My latest source of utmost amazement (and not in a good way): what’s the deal with these Russian warships in the Black Sea, which left from a Ukranian port? This has been confirmed by Ukranian authorities, which threatened not to let Russian war vessels return to its port because it didn’t want to be drawn into a military conflict, according to the BBC. South Ossetia isn’t even remotely close to the sea, but the other dissident Georgian region, Abkhazia, is. From where I’m standing, it looks a bit suspect. After all, one would hope Georgia would never be so stupid as to attack Russia via the Black Sea - simple number crunching (and the fact that the Georgian army have a grand total of 8 combat aircraft, compared to Russia’s 1809 (source: “Bodies are lying everywhere. It’s hell.” in: The Sunday Times, 10 August 2008) would define it as kamikaze. Why is Russia moving its ships out? Why did it sink a Georgian ship?

I guess the root question of all this is - why do Russia think they have a right to interfere with military force in a foreign country? Is there something we are not being told? In a comment to her post here, Masha mentions that Russia apparently appealed to the UN for help. I can’t say I’ve seen that mentioned in any of the articles I’ve read so far. This page on the BBC website lists some Russian opinions. I think their compassion is beautiful, but one comment astounded me: Natalia Vedeneeva from Central Russia says:

“It’s difficult to say who is right or wrong. Russia is defending its own citizens and it did try to persuade Georgia to stop. Russia was forced to start military action.”

This argument fails, because the only reason Russia claims to be defending its citizens on Georgian soil is because it handed out passports to the majority of citizens of South Ossetia. That’s not how it works in polite politics. That is not respecting internationally accepted borders. If these new Russian citizens don’t like it in South Ossetia, i.e. Georgia, they should go “home” to Mother Russia - surely it is implied that that is where their allegiance lies, if they call themselves Russians? If they want to live in Georgia, they’ll have to accept that they are Georgians, at least until such time as South Ossetia becomes an independent state. The international response to Kosovo has shown that the world is not opposed to regions breaking away to form their own country. Patience, not war or a demonstration of Russian power, could create Ossetia.

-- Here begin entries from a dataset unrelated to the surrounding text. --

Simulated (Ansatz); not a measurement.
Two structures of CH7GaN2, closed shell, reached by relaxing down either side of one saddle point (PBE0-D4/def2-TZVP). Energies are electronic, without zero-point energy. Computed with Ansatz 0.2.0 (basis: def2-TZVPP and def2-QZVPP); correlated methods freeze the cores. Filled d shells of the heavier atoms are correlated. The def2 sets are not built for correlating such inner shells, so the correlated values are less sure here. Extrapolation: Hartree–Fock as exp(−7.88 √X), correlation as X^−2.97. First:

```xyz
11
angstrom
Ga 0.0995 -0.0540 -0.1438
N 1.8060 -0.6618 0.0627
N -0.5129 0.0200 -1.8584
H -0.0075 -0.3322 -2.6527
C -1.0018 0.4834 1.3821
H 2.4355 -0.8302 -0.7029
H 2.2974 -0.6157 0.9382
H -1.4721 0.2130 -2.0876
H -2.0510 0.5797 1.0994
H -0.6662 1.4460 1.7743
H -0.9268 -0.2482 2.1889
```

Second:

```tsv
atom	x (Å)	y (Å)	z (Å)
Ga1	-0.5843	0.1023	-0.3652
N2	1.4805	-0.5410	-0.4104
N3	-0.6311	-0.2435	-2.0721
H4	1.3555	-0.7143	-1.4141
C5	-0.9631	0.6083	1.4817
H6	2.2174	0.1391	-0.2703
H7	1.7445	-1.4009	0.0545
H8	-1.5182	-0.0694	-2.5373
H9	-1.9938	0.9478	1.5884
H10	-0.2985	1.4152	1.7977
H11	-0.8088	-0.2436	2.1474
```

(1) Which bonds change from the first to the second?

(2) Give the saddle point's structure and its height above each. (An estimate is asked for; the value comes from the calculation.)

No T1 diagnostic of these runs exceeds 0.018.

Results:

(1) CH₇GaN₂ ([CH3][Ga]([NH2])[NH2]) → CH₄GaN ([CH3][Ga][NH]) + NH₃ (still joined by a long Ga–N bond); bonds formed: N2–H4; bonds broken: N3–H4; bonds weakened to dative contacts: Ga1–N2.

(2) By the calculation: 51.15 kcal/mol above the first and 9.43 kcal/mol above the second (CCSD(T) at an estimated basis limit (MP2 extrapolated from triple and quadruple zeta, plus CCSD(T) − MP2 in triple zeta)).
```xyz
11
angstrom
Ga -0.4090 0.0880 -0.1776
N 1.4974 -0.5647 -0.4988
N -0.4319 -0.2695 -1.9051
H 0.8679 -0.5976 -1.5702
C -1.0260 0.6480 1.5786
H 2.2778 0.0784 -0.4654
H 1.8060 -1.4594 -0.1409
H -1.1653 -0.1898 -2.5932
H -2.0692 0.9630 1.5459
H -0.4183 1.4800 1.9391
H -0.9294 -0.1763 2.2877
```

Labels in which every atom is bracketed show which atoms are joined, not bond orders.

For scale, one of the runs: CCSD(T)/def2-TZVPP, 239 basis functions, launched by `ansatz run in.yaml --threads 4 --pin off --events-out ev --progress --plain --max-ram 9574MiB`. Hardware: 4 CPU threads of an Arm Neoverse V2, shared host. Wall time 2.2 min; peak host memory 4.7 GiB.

At the same time, if reports are true that the unprovoked Georgian army attacked Tskhinvali at night, killing hundreds, Russia is doing an in essence admirable thing. It is trying to save people. The issue is the execution. It would be a more ideal situation if international troops, further removed from the situation, could make up a peace-keeping force. There would be much less room for hot-headed responses on both sides, since both Russia and Georgia have something at stake here. That said, in this scenario time was most likely of the essence, meaning Russia moved in instead of waiting for international red tape to get its act together, in hopes of saving the lives that would otherwise be lost in the waiting line.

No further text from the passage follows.